Haiti: Slow Recovery In The Misery Of Tent Cities, Cholera And Political Vacuum
One year after the massive earthquake struck Haiti on 12 January, 2010, Haitians are still grieving their incredible losses. It is time for the global community to reflect on the little that has been accomplished, mainly by NGOs, and why the progresses made have been so incredibly slow as challenges facing Haitians seem to be piling up.
A year later, hundred of thousands of earthquake victims are still living in tent cities, where the risk of rape is rampant for women. The cholera epidemic is still a daily threat, and has already killed thousands despite the incredible efforts of NGOs such as Doctors Without Borders. The recent contested elections have created a climate of political uncertainty creating an even bigger vacuum in an already crippled government.
Even before last year’s earthquake, Haiti was the poorest in the Western hemisphere. In 2009, it was ranked by the United Nations development program as one of the world’s 50 poorest countries. In short, life was already an overwhelming daily struggle for most families. When the earthquake hit, Haitians’ precarious lives became an instant nightmare.
The earthquake killed more than 220,000 people and injured over 300,000, and left more than one million (or about 10 percent of the population) homeless. Hundreds of thousands of victims are still living in the inhuman conditions of the tent cities camps today.
Over 12 months, most tents have become nothing more than shredded tarps. The majority of Haitians still living in these horrific conditions are located in 1,300 temporary camps in and around Port-au-Prince.
The very sluggish recovery can be blamed on the lack of coordination between all the NGOs involved in the process of reconstruction and a failed government. Some of this blame belongs squarely to former president Bill Clinton, who was designated by the UN as the point person to coordinate the international aid effort.
The United Nations, meanwhile said today that Haiti’s recovery would be an “absolute priority” for the world body in 2011, and President Obama urged the international community to “fulfill the pledges it has made”.
However, one year later, Haitians feel that the international community has dropped the ball, and even made their predicaments worse. Many Haitians are enraged at the UN peacekeepers for the fact that UN troops from Nepal likely brought cholera to the island.
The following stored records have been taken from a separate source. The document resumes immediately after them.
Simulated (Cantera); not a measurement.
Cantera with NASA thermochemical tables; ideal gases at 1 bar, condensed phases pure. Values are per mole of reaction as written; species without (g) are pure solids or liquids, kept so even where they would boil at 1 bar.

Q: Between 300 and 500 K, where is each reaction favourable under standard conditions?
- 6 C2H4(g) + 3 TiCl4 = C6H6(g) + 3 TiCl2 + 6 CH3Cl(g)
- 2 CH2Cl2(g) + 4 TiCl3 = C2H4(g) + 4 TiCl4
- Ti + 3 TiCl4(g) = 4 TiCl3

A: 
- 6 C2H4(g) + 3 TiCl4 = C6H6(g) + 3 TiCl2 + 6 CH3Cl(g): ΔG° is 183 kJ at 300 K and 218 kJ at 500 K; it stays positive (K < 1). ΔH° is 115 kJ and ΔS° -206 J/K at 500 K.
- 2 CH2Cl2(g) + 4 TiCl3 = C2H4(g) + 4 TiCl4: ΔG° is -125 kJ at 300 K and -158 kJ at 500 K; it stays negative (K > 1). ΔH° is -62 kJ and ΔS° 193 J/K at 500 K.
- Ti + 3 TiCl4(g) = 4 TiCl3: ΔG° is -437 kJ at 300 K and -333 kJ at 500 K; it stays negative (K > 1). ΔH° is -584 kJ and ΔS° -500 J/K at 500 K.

International donors have pledged almost $10 billion for Haiti’s reconstruction, but a year after the quake little of it has reached the country, as many donors, such as the Red Cross are waiting for more political stability.
Shortly after the earthquake, IMF’s head Dominique Strauss-Kahn called on the necessity of a Marshall Plan for Haiti. This much needed Marshall Plan has failed to materialize, and the global community should acknowledge its incredible shortcomings.